An old financial joke says, “There is always more month at the end of the money.” If we’re very honest, those of us that live in industrialized nations have so many conveniences and luxuries that are within an arm’s reach, we often can lose sight of how much disposable income we dispose of in an inefficient manner.
With that in mind, let’s look at 10 ways you can cut back on how much you spend on certain things, without losing any quality of life at all.
Don’t pay high prices for premium gas because it’s not necessary and it won’t improve the vehicle’s performance. Higher octane gasoline only exists for cars with higher compression ratios, like high-end sports cars. These types of vehicles need the most expensive premium gas. Most cars, however, see no benefits from premium gasoline. As long as the manufacturer does not mandate high-octane gasoline, regular (octane 87) is the best option and is the best for your budget.
If you save 15 cents per gallon by switching to 87, that could put about $100 back in your pocket if you go through the 656 gallons of gas per year the average driver burns up.

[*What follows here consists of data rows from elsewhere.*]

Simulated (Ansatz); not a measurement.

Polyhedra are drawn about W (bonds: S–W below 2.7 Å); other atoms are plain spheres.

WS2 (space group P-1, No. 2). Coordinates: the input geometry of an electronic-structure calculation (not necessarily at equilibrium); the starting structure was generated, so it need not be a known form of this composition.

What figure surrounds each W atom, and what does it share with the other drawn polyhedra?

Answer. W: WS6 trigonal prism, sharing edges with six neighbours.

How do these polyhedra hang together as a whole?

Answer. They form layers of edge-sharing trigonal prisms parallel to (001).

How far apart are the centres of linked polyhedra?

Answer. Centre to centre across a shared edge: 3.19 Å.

Riding your bike to and from work would make some major cutbacks on gas money as well.
9. Bottled Water
To get the recommended 64 ounces of water you need daily from bottled water, you’d pay at least $3.75 a day, or $1,369 a year. But tap water at restaurants, your office, the gym, or anywhere else where the water bill isn’t in your name costs you fractions of pennies in the taxes that go toward infrastructure maintenance – it’s appreciably free. DO NOT fall for the hype of the bottled water companies – you will not die next week from poisons in your city’s drinking water. Almost none of the US municipal water sources have any contamination. Situations like Flint, Michigan are extremely rare.
8. Cable TV
Most cable plans cost at least $50 per month. You could get a subscription to Netflix, Hulu, and Amazon Prime Video and still pay less than that with monthly costs combined. And with a one-time purchase of a digital antenna, you can still get dozens of TV channels and enjoy sports, news, sitcoms, and so on.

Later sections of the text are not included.